Known as “night owls,” the first diners were horse-drawn carts equipped with a griddle and icebox, selling snacks outside the city’s honky-tonks from dusk till dawn. These crude vehicles were replaced in the late 19th century by discarded streetcars retrofitted with a counter and stools. By the 1930s, companies were manufacturing stationary structures that looked like streetcars, featuring art deco streamlining, now outfitted with booths to encourage families. And in the 1950s, eastern Mediterranean immigrants took over the trade, and the Greek diner was born. The menu had evolved over the years into a compendium of classic American dishes: soups, sandwiches, roasts, seafood, hamburgers, all-day breakfasts, spaghetti, and spanakopita.
Now the diner has come full circle. On the Bowery—once the city’s most hardscrabble thoroughfare, these days sprouting boutiques, discos, and art galleries—a new-wave version has appeared in precisely the same place where the original night owls sought out their customers. In emulation of Pulino’s, Bowery Diner is heralded by a garish red neon sign that says “Diner” in an antique font. It would be easy to call it an eyesore, except the sign vaguely recalls Edward Hopper’s Nighthawks. But does the place really qualify as a diner? Well, yes and no.
The brilliantly lit interior features expanses of teal and antiseptic white, alternating with waffled metal surfaces that playfully suggest diners of the past. This being a modern restaurant, there’s a cocktail bar up front, configured like a lunch counter. The menu’s bedrock is seven hamburgers, priced about twice what you’d expect to pay in a diner. Nevertheless, the hamburger deluxe ($14) is opulently good. The soft bun embraces double patties with a choice of salad or fries. Rather than the underdressed salad, pick the fries, made from dense, moist spuds and nicely browned. Remember that in a traditional diner, the fries are invariably awful.
But instead of the standard burger, why not check out the Bowery Special ($15)? One of the patties has been replaced with a salty plank of house-smoked pastrami. The two warring slabs are separated by a French slice of Gruyère, the world’s greatest melting cheese. On the other hand, maybe you’d rather have just the pastrami without the burger. Called “smoked meat” in emulation of Mile End, Brooklyn’s Montreal-style deli, the smoked-meat sandwich is slightly milder than the pastrami at Katz’s. Bowery Diner is making a sincere attempt to soak up our city’s culinary terroir.

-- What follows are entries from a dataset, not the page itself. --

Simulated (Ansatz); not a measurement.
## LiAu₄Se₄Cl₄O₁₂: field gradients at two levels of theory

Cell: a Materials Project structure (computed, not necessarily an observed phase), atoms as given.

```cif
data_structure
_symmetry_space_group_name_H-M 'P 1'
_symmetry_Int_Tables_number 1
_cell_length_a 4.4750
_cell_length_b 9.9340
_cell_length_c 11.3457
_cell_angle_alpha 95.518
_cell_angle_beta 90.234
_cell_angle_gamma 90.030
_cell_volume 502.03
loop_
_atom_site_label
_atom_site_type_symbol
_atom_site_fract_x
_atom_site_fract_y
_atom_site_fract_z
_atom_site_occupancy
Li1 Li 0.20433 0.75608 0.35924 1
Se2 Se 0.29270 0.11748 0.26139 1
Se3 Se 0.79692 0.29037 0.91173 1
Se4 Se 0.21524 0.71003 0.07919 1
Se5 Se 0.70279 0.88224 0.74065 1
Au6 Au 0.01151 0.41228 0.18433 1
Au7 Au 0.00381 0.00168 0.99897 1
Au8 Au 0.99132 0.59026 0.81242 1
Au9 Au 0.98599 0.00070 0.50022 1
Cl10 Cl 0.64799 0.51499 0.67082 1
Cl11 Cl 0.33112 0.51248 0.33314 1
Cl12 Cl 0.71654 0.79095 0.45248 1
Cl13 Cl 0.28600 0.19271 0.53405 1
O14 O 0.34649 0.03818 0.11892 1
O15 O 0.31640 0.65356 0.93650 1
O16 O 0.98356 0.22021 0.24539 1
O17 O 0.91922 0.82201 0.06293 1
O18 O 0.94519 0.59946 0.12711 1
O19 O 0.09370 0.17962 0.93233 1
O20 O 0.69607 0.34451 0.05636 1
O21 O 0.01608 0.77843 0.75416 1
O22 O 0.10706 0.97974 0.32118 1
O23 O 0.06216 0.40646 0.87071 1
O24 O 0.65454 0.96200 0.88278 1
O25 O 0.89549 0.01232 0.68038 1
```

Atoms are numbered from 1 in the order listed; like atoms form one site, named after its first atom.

Also in a diner vein, there’s a good French onion soup ($9) and a less satisfactory clam chowder, plus mac and cheese, a few forgettable salads (pro forma in conception and lacking enough dressing), and a smattering of sandwiches. In addition, a breakfast menu available until 5 p.m. includes pancakes, waffles, eggs, and morning meats. The maple sausage and bacon verge on spectacular, while the meager pancakes ($7.95) are not the fluffy flapjacks brunchers dream about, unless you pay extra for chocolate chips, passion-fruit sauce, and bananas and butterscotch.
At this point, the pretense of a diner menu slips away like a discarded paper coffee cup with pictures of the Parthenon on it, and we find ourselves sitting in a French brasserie. An extensive raw-bar selection can be accumulated into surprisingly authentic plateaux de mer ($72/$102). There are whelks, for God’s sake—just try requesting those in a Greek diner—served raw or cooked with garlic butter. You’ll also find periwinkles, Jonah crab claws, oysters, scallops, clams, mussels, snow crab “clusters,” and calamari, variously available in cooked or uncooked form. Best is a mackerel ceviche that comes in the thick vinaigrette of the kind that should, I guess, have been on your salad.
And the Frenchness doesn’t stop there. Among entrées, there’s a choucroute garni ($24), porkily featuring smoked belly, smoked loin, boudin blanc, kielbasa, a frankfurter, and, the time I tried it, about three soupy gallons of kraut. Duck confit comes with curly fries—a first on either side of the Atlantic—and there’s also a whole homard served incongruously with coleslaw, recalling that lobsters are what the French really envy us for, besides Hollywood. Inevitably, there are expensive invented cocktails, whole bottles of wine that aren’t as pricey as you’d expect, and cans of beer. To pay $6 for Porkslap, though, is a crime against beer drinking.
So what do we have, in total? A diner giving itself airs. But also remember, as real diners close up all around us, that maybe Bowery Diner will turn out to be the last one standing—at least in one newly chic downtown neighborhood. So shut up and eat your hamburger.